You may have many wonderful ideas that include the use of technology to enhance the way students learn and interact with each other. The problem is how to get them past the gatekeepers.
Who are the gatekeepers?
Gatekeepers are typically the departments that usually hinder new ideas for eLearning projects. The reason for this is their inability to realize what you are attempting to do. They set their sights only on their own department and can’t see the bigger picture.
What is the problem?
Not everyone sees what you are attempting to do. You just want to change somebody’s life for the good by turning your ideas into reality.
A simple email to these gatekeepers / stakeholders in which you share your ideas just won’t cut the ice. What exactly can you do to get your ideas approved and going?
First you will have to organize a meeting between the stakeholders and the gatekeepers. The robust and open discussions between different departments within the organization can become amusing! If you can even one key stakeholder to back up your concept, that can help you get your message across.

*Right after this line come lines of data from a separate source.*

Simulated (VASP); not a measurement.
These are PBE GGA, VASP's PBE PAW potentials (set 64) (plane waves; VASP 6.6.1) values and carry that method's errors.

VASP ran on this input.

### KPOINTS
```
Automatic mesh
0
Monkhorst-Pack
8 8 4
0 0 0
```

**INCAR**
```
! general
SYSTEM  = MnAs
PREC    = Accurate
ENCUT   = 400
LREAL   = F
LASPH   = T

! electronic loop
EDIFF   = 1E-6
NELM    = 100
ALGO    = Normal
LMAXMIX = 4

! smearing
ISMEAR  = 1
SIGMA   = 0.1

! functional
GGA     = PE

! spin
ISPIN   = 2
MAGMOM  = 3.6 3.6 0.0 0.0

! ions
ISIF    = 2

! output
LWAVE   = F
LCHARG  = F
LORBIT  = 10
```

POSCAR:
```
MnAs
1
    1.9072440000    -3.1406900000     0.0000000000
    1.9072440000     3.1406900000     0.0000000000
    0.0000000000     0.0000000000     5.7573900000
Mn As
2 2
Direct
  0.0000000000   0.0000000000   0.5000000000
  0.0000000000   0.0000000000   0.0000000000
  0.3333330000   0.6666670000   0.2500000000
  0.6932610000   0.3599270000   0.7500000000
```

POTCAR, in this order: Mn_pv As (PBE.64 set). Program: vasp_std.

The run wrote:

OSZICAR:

Sometimes an eLearning specialist just doesn’t have a clear and detailed understanding of your project and doesn’t know how it will help the organization. Your argument may then very well fall on deaf ears. This often happens. It’s like walking into a kangaroo court: To win them over you must start by proving that you are innocent.
So how can you win over the gatekeepers?
This is a tough question. I don’t have an exact answer, but here are a few suggestions you can try out:
1. Justify again and again
Keep on justifying why the project is rewarding to the participating students. This will improve your chances of getting it approved.
2. Refer to other projects
Show projects, be it inside or outside your own company, that are similar to that which you propose and explain why they are successful.
3. Conduct a survey to support your project
It helps to present your ideas together with hard facts. They show that you’ve done some research to support your concepts.
4. Plan and promote a support mechanism for the project to move forward
Provide tools and mechanisms to overcome resistance and to show the project will be supported when moving forward.
5. If possible, get an external third party to corroborate your idea on industry level
This can be risky as it can cost you money. But if you’re able to get your idea approved by an industry expert, it adds merit to your proposed project.
6. Determine the ROI of your Project if you can
If you can create a document showing Return On Investment (ROI), you might get the backing of the financial department, which will be a great help.
7. Run a risk analysis
Providing an analysis of risks and dangers of the project shows that you’ve done a thorough research.
8. Believe in what you can accomplish
Convincing the gatekeepers to accept your innovative ideas is never going to be easy. But keep trying nevertheless and look past the gatekeepers to visualize the students who will successfully use the technology you’re proposing.